Deep Rifts at UN Loss and Damage Talks Cast a Shadow on Upcoming Climate Conference

Developing countries oppose the U.S.-led plan for the World Bank to host the new climate fund, and question the credibility of developed countries that have failed to deliver on other climate promises.

Climate negotiators from rich, industrialized nations and poor countries devastated by global warming are starting one last make-or-break meeting Friday to finalize plans for a new fund to help developing countries pay for climate-related losses and damages that they have done very little to cause. The stalemate thus far in the negotiations shows there is still a wide gap between the climate aid developed countries have long promised and what they are ready to deliver. 

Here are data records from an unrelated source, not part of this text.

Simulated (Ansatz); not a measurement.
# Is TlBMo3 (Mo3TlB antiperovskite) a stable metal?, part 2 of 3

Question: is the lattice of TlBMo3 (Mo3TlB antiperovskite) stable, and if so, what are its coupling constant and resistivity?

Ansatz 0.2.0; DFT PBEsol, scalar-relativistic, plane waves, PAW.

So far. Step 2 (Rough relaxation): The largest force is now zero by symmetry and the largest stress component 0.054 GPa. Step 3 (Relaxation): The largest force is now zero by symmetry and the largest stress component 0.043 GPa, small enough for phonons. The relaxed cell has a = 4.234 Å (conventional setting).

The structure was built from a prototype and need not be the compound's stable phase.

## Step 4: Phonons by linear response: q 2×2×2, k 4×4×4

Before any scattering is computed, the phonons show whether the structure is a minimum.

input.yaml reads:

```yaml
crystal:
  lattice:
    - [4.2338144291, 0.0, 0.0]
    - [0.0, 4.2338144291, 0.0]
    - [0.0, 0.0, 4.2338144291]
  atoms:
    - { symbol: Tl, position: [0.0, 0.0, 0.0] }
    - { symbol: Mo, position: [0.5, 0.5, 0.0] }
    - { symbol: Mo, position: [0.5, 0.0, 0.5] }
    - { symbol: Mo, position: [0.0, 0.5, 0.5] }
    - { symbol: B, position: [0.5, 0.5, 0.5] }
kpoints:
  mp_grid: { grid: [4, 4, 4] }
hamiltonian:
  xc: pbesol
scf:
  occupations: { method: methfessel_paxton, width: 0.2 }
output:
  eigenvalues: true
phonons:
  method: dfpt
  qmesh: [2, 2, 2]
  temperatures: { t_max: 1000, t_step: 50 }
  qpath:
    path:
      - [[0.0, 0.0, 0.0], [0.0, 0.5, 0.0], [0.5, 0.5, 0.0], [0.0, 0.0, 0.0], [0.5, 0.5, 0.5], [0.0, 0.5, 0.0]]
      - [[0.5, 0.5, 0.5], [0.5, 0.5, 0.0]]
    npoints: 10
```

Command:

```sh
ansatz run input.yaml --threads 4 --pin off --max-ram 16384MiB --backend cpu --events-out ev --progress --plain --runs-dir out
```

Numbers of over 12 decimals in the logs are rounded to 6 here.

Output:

Climate policy analysts said a failure to reach an agreement could undermine the COP28 global climate talks being held from Nov. 30 to Dec. 12 in Dubai by eroding what little trust developing countries have toward developed countries.

Loss and damage is a technical United Nations umbrella term for arrangements to cover the cost of permanent and irreversible climate impacts that can’t be mitigated or adapted to. It was first formally mentioned in 2007 at COP13, and grew out of Article 4 in the 1992 United Nations Framework Convention on Climate Change, in which developed countries made a commitment to “assist developing country Parties that are particularly vulnerable to adverse effects of climate change … by providing new and additional financial resources.”

Loss and damage includes impacts like the permanent loss of lands and homes to sea level rise, the costs of rebuilding infrastructure damaged by flooding and the loss of revenue from agricultural crops destroyed due to drought. Globally, climate economists say the measurable annual cost to developing nations will reach an estimated $400 billion by 2030, and soar above $1 trillion by 2050.